Editorial Comment:   Coming up soon (as soon as I can format it for posting) and covering some of the same ground as Curt’s, is a list of “100 Good Detective Novels,” by Mike Grost. The emphasis is also on detective fiction, so obviously some of the authors will be the same as those in Curt’s list, but Mike doesn’t restrict himself to British authors, and the time period is much wider, ranging from 1866 to 1988, and the actual overlap is very small.

   Some odds and ends this time, almost of them dealing with small typographical errors that have been spotted and corrected in Part 34 of the online Addenda to the Revised Crime Fiction IV, by Allen J. Hubin.

COBB, (GEOFFREY) BELTON. 1892-1971. Son of Thomas Cobb, 1835-1932, q.v. Sales director for Longman’s publishers and a regular contributor to Punch and other magazines. His detective novels invariably involved one or more of three series characters: Inspector Cheviot Burmann (41 titles), Bryan Armitage (21 titles) and Superintendent Manning (6 titles), with some overlap. A small handful of stand-alone novels are also included in his entry in the Revised Crime Fiction IV.

DEHAN, RICHARD. Pseudonym of Clothilde (Inez Augusta Mary) Graves, 1863-1932, q.v. Under this pen name, the author of two story collections included in the Revised Crime Fiction IV; some of the stories are criminous.

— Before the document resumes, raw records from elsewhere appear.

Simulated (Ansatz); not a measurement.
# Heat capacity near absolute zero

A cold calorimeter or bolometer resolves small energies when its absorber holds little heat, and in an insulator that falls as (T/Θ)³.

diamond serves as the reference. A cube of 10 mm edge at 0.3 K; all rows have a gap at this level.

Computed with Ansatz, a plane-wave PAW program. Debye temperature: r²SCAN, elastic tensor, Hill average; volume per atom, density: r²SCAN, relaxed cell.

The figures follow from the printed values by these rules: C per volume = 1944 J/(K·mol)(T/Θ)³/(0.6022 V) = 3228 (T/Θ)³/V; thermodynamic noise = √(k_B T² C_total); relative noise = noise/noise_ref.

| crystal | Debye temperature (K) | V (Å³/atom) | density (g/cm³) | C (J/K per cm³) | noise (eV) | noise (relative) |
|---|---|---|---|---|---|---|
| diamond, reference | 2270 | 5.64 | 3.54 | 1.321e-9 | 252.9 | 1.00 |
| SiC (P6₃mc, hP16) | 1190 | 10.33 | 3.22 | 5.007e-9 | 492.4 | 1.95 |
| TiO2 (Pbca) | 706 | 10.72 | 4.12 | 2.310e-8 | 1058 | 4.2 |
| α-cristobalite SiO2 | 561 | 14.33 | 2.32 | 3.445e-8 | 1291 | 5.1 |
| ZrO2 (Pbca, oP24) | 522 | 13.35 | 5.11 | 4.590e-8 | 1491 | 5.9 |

FORSYTE, CHARLES. Joint pseudonym of Gordon Charles George Philo, 1920-2009, and his wife Mavis Ella (Galsworthy) Philo, 1920-1986, qq.v. Under this pen name, the author of four crime and/or espionage novels included in the Revised Crime Fiction IV, three of them cases for Inspector Richard Left. Of special note is the following book, also in his CFIV entry:
      The Decoding of Edwin Drood. Gollancz, UK, hc, 1980; Scribner, US, hc, 1980. Discussion of previous attempts to complete the novel by Charles Dickens, 1812-1870, with a new ending by this author.

         CHARLES FORSYTE Drood

GRAVES, CLOTILDE (INEZ AUGUSTA MARY). 1863-1932. Add name in full (first named sometimes spelled Clothilde). Pseudonym: Richard Dehan, q.v. Born in Cork; actress, journalist, illustrator, poet and playwright. Under her own name, the author of one title included with a dash in the Revised Crime Fiction IV. See below. Other work, according to one source includes “humorous novels and stories of witchcraft and pagan religions.”
      -Dragon’s Teeth. Dalziel Brothers, UK, hc, 1891. Add setting: China. [A tale of daring adventure, hardship and love in China during a native uprising.]

HAMILTON, [LORD] FREDERIC (SPENSER). 1856-1928. Add biographical information: Was in Diplomatic Service, serving in Berlin, Petrograd, Lisbon and Buenos Aires. Member of Parliament; editor of Pall Mall Magazine. (Some sources say that he introduced the sport of skiing to Canada in 1887.) The author of one standalone novel in the Revised Crime Fiction IV, plus seven story collections involving series character Mr. P. J. Davenant. One of these is shown below (Nash, 1915). According to Lofts & Adley, Philip John Davenant was “a public school boy [whose] adventures took place while he was still a pupil at Tonbridge School […] In addition to an amazing bent to criminology [he had] a wonderful knowledge of the German language.”
      -Lady Eleanor, Private Simmonds, and Others. Hurst, UK, hc, 1919. Correct setting: Ireland.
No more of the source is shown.